FIG. 2a shows one application of the method of FIG. 1. The user selects an image and selects a feature (or more than one feature) from part of an image in accordance with steps S100 and S102 of FIG. 1. In this case, the user has found a photo 10 of a room, and they have selected the armchair 12 as being the item they are interested in basing the search on. In this implementation, no additional images are used and thus the combination step only has one input, the armchair. No weighting is applied but clearly the method could be optionally adapted to add weighting. Three different results 14 are returned by the search. Each of these results is a different armchair or sofa having similar color and style to the one selected. A user could then repeat the process with one or more of these search results.
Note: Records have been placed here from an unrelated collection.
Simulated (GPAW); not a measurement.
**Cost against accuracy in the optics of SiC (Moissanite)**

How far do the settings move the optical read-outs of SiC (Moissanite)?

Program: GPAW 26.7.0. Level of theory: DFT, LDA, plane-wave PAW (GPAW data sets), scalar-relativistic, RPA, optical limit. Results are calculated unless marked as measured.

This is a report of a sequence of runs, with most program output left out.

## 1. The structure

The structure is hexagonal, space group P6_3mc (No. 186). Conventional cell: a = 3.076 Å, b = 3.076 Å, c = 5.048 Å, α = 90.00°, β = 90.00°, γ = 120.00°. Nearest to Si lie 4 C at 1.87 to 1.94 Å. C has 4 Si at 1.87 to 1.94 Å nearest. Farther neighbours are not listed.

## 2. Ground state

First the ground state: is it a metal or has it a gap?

FIG. 2b shows an alternative application of the method of FIG. 1 in which a user selects a feature (or more than one feature) from multiple images and combines them to form an item for searching. A user selects the shape 20 from a first image 30 (in this case a dress) image in accordance with steps S100 and S102 of FIG. 1. The user then decides to use additional images and method repeats steps S100 and S102 to select the color 22 from a second image 32 (in this case a different dress). Finally, in a third iteration, the pattern 24 from a third image 34 (also a different dress) is selected. In this case, the color and pattern have been selected from parts of the second and third images, rather than using the colors of the images as a whole, although the latter would also be possible. Accordingly, in this implementation, the features are shape, color and pattern together with a part of the image. The selected images and their features are combined to form a composite query. In this example, a composite image 28 having the selected shape 20, color 22 and pattern 24. No weighting is applied but clearly the method could be optionally adapted to add weighting. The composite image is used as the basis for the search.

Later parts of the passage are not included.